Saturday, April 4, 2009

Easter eggs, Easter bunnies and Easter crosses.

We had the Easter egg hunt and festival today at church. You know the drill: plastic eggs stuffed with melting chocolate eggs inside, go-fish games in little vinyl pools of water, ring-toss, face-painting, the space-alien bounce house, and wafting over all of it the smell of freshly popped popcorn and new-spun cotton candy.

As I was watching the kids bouncing and squealing, I realized what picture was presented to those driving by on the main road in front of the church: There was the bounce-house, but in front of it were the three large wooden crosses that we put out for Holy Week. For a moment I had a theological crisis. What does it mean to juxtapose eggs, bunnies, bouncing and crosses? What does it mean to have laughing children in the shadow of the cross?

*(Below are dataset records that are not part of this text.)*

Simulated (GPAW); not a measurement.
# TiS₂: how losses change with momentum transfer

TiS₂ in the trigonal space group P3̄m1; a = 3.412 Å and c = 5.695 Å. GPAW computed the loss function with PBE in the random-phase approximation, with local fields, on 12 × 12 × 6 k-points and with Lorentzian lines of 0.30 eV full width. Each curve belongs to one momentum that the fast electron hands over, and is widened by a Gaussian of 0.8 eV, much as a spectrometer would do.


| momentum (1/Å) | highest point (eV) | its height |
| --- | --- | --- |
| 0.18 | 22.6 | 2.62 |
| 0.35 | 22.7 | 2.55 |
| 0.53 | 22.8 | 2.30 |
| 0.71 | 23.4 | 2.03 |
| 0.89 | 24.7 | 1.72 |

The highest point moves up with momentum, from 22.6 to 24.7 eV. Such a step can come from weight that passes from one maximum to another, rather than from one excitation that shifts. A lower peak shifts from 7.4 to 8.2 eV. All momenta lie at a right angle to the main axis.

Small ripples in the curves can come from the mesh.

I will admit that I was a bit uncomfortable. And maybe the conclusion I came to is simply justifying my own discomfort; but I think that the joy of the day in the shadow of the crosses reflects hope. Don't get me wrong: I want those children and their parents to understand what it means to put empty crosses (symbols of Roman execution) in the front yard of the church. I want them to understand how it was that Jesus turned the sign of despair and death into a sign of life and hope. But that understanding will only come if those who attend Easter Egg hunts and play in bounce houses feel for themselves the joy of the family of faith. It will only come if those young (and sometimes not-so-young) parents recognize that they are important to us. They won't know right away that it is obedience to the Lord who died on the cross that drives us to reach out and share joy with them, but they will feel the joy and the love.

Tomorrow is Palm Sunday and we start into Holy Week. The Easter eggs will be put aside and we will turn to the deeper things of God. But even as we contemplate the betrayal, arrest, and execution of Jesus, I pray we remember that it is precisely joy and love that are the deeper things of God.

1 comment:

  1. You have a real blog now! Yay! You've been added to my reader.